Recent research and case studies reveal opportunities for rethinking digital and on-campus experiences from the ground up by stripping away friction, designing around what students actually want, and creating emotional moments that stick.
Here are five of them.
A recent ADV Market Research/Echo Delta study using a Top Tasks methodology found that when students visit Admissions & Financial Aid pages, seven of their top eight priorities are about cost. And yet, cost information is often buried, overly technical, or split across multiple pages.
The same study revealed payment plans ranked as the second most important task on those pages. Yet, few schools feature them prominently or position them as part of the financial aid conversation.

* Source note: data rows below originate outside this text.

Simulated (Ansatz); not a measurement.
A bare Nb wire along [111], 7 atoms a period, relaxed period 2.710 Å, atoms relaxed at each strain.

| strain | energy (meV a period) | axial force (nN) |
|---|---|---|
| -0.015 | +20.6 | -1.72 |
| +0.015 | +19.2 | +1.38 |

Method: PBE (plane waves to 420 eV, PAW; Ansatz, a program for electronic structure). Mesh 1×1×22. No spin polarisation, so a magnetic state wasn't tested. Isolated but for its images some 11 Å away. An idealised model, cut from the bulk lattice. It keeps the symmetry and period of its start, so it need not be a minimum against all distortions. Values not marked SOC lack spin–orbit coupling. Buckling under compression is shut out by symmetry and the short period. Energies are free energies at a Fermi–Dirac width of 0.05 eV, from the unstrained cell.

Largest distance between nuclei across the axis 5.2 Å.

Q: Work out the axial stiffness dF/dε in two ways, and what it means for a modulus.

For academic program pages, students want practical, life-fit details (modality, time to completion, schedule) and specific outcomes (career paths, employment rates, alumni stories from your program). This is where many institutions misfire by showcasing content like generic labor market stats instead of answering the question: What happens to students like me who graduate from here?
The kicker? When higher ed professionals were asked to predict student priorities, they were only right about half the time.
Similarly, RNL’s Dr. Raquel Bermejo found financial anxiety is the top factor stopping students from applying or completing applications. If all students see from you are transactional reminders (“Your transcript is missing”), you risk missing the real barrier.
The takeaway is clear: we need to let real student behavior and needs guide content and experience decisions.
Do This: Put payment plan info front and center on Financial Aid pages, in plain language.
Not That: Hide it three clicks deep in a PDF or scatter it across multiple pages.
Angelo State proved how transformative this can be. By redesigning their program pages to support a natural, intuitive student journey, they saw a 370% increase in requests for information (RFIs) in just one month.
The team prioritized prospective student needs first and layered in content for parents, reducing clutter and restructuring pages to answer top questions in real time. They embedded short, program-specific RFI forms directly on each page to make it quick and easy for students to take action, and added clear financial aid and scholarship information so affordability questions were addressed without extra clicks.
Think of your program pages as your 24/7 digital recruiters. They need to anticipate questions, answer them clearly, and give students a reason to take the next step.
Do This: Anticipate and answer student questions. Deploy tools that can help you make traditional forms more dynamic and behavior-driven.
Not That: Make students dig through menus to find tuition info or contact forms.
As consultant Jeremy Tiers points out, longer emails tend to get ignored. Gen Z and Gen Alpha are used to quick, to-the-point communication. Overloading them with paragraphs of copy, multiple links, and competing CTAs isn’t just ineffective, it’s overwhelming.
Instead:
Shorter emails don’t just get read more. They also build a communication brand that promises students you won’t waste their time.
Do This: Send a 3–4 sentence email with a single, relevant CTA.
Not That: Overload with multiple paragraphs, links, and competing CTAs.
From the first form fill to later-stage outreach, progressive profiling ensures you’re collecting the right information at the right time. The team at Purdue University's Mitch Daniels School of Business shared in a recent podcast that the goal is to build a complete picture of each student’s interests and intent over time, without causing form fatigue.
Start with easy, non-intrusive questions (intended major, biggest college concern) in your earliest touchpoints. Use their responses to trigger more personalized follow-ups. By the time they’re deep in your funnel, you’ll have rich insights to guide one-on-one conversations and targeted content.
Do This: Ask “What’s your intended major?” in the first form, then follow up later about career goals.
Not That: Ask for everything (address, GPA, test scores, extracurriculars) in the first interaction.
The most effective visit days aren’t just tours and info sessions; they’re choreographed moments that immerse students in stories they can see themselves in.
That means having current students share authentic, unscripted experiences that speak to prospective students’ hopes and fears, designing spaces and activities that bring your brand promise to life (think a collaborative classroom, a service project, or a hands-on lab demo), and ensuring every person they meet, from faculty to financial aid, reinforces the same core messages they’ve already seen online.
This approach works just as well for virtual visits, where those same authentic moments can be repurposed through short videos, live Q&As, and informal student-faculty conversations. When the digital journey and the in-person visit feel connected and consistent, you create the emotional momentum that turns “I’m interested” into “I’m enrolling.”
Do This: End a campus tour in a bustling student space where visitors can chat with real students.
Not That: Rely only on a scripted info session and a walk across campus.
Students aren’t comparing your institution to just your competitors. They’re comparing it to every frictionless, personalized, emotionally engaging experience they’ve ever had. When you design every touchpoint with their real priorities in mind, you don’t just inform them, you move them.